Rube Goldberg Machines

Essays in Mormon Theology

Poem

Adam S. Miller. Rube Goldberg Machines: Essays in Mormon Theology.
Draper, Utah: Greg Kofford Books, 2012.

Philosopher Adam S. Miller, who teaches at Collin College in McKinney, Texas, and presently serves as director of the prestigious Mormon Theology Seminar, has written a small book that deserves big attention.

In his thoughtful preface, historian Richard L. Bushman asserts that “Adam Miller is the most original and provocative Latter-day Saint theologian practicing today” and that, like other philosophers and theologians, his writings reflect his possible doubt that his subject “can be reduced to a rational orderly system” (xi). But, for me, there is immense continuity to the book’s fourteen essays, each of which interfaces with the restored gospel in impressively universal terms—speaking not only in philosophical abstractions but also addressing everyday human concerns. It is clear that Miller got his initial scholarly training at Brigham Young University; he in fact credits particularly James E. Fauconer, Stephen E. Robinson, and Robert L. Millet. He also shares supportive utterances by a number of recent and present-day General Authorities—including President Ezra Taft Benson, President Boyd K. Packer, and Elder Bruce R. McConkie—that may further surprise you.
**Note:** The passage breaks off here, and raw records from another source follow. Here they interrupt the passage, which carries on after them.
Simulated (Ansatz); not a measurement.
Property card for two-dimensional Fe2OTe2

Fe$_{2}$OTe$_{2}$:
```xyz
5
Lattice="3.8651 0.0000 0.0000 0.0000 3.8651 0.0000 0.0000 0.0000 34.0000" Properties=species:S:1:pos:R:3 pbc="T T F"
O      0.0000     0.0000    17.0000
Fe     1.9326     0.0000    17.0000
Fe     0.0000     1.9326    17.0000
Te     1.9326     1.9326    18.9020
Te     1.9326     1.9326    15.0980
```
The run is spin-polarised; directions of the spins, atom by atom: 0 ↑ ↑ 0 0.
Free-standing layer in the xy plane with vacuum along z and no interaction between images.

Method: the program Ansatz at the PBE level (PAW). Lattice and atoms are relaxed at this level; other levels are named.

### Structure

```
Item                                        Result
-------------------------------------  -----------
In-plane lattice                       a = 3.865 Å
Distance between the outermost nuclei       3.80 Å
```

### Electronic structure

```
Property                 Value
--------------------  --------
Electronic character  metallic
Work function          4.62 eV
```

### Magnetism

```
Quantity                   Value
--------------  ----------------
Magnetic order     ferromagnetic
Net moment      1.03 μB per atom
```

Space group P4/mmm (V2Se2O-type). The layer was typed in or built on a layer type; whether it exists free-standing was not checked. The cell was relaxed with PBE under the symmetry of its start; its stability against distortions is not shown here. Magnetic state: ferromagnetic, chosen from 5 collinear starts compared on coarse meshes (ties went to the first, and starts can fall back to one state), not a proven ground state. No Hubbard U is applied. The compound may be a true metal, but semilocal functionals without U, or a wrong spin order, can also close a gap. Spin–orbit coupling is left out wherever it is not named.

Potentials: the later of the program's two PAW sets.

Rube Goldberg Machines is one of the best and most important commentaries on the gospel and on life itself that I have ever read. It can perhaps be best compared to Ecclesiastes, The Annals of Confucius, or the compact wisdom of the Tao Te Ching. Save for the electrifying thought of the French Jewess Simone Weil, one of Christ’s most astute modern-day disciples, whom, to my mind, Miller resembles, I can think of no one else who has so “universally extended” (Miller’s phrase) my understanding of the gospel’s essential concepts and their implications for an authentic and blessed spiritual life. The book’s seemingly facetious title is ironically self-effacing. Do not allow it to keep you from what it contains, which is deadly serious and utterly orthodox in its devotion to the Mormonism we all know but do not fully enough fathom. That’s why you need to read this book.

Toward the book’s outset, Miller introduces the less familiar term “givenness,”1 which he equates with Christ’s universal bestowal of grace upon all humankind, whatever our circumstances (4). This concept reminds me of that grim “necessity” that Weil invokes in her renowned essay on The Iliad and to which we must properly resign ourselves but that enables our lives to be increasingly meaningful.2 In repenting and coming to the Lord, we sacrifice our personal preferences and recognize our weaknesses, entitling us to his healing, sustaining grace. This prompts in me the realization that the countervailing “works” we most need to bring forth are neither more nor less than a broken heart and contrite spirit and all else they invariably lead to. For Miller, this links with Mormonism’s “revolutionary” appreciation of eternal marriage and the perpetuation of family ties—“the task of unknotting the threads of fear and desire that have prevented me from unconditionally embracing my family and my family from unconditionally embracing me” (17).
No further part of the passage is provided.